One question keeps following Micron shares around the market right now, can they climb all the way to $2,000 in 2026? The honest answer is that it looks unlikely, and even that is putting it gently. The stock would have to roughly double from its all-time high near $1,200, and the most aggressive price target on Wall Street today, $1,750 from Susquehanna, still sits well below that mark.
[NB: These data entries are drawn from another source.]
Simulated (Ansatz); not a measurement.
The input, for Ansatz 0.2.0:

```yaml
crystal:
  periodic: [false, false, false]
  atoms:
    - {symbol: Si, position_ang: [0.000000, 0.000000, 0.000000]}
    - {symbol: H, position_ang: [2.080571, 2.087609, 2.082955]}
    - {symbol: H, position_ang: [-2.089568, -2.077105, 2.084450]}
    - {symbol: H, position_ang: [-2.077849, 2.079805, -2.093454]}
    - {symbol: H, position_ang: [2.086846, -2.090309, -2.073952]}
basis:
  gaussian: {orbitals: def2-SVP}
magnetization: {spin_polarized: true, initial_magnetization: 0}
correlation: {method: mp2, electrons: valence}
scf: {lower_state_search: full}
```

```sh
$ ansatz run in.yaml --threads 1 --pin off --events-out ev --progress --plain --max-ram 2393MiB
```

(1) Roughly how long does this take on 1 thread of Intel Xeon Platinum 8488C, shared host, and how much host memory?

The HBM Shortage Is Powering the Rally
Whether Micron can reach $2,000 next year comes down almost entirely to supply, and that story begins with the company's HBM, or high bandwidth memory, capacity. Micron sold out its entire 2026 production months ago, a point CEO Sanjay Mehrotra confirmed on an earnings call late last year. Scarcity like that almost never shows up in the memory business, and it goes a long way toward explaining why traders have bid the stock up so aggressively this year.
Sanjay Mehrotra said:
Our Q2 outlook reflects substantial records across revenue, gross margin, EPS and free cash flow, and we anticipate our business performance to continue strengthening through fiscal 2026.
Micron's AI memory growth flows almost completely from HBM orders tied to AI data centers, and that is really the heart of the $2,000 debate. Analysts expect the HBM market to swell from around $35 billion in 2025 to roughly $100 billion by 2028, while Micron says it can fill only about half to two-thirds of what customers are currently asking for. An oversold market like that tends to hold prices high for a while, even if the imbalance does not last forever. If the stock does touch $2,000 in 2026, this shortage will have to do most of the heavy lifting.
What Analysts Actually Model for 2026
Look only at the figures Wall Street is genuinely working with and the gap becomes obvious. Most realistic 2026 forecasts top out somewhere between $1,500 and $1,750, not $2,000. The average 12-month target sits closer to $1,000 right now, even with 44 analysts rating the stock a Strong Buy.
The longer view tells a different story. Micron keeps adding capacity every quarter, something Mehrotra has pointed out more than once, so supply is slowly starting to catch up, just at a pace behind demand. Whether the stock hits $2,000 specifically in 2026, or simply lands somewhere lower until 2027, depends on how quickly that new capacity comes online.
So Will It Get There in 2026?
Not at this stage, and probably not by year's end either. The HBM shortage is real and the AI memory growth story remains intact, yet most 2026 forecasts still land well under $2,000. A move that big looks far more plausible around 2027 or 2028, once another couple of years of capacity and earnings catch up with demand that is currently outrunning everything Micron can produce. Nothing in the data right now points to $2,000 in 2026, but the long-term setup still looks strong.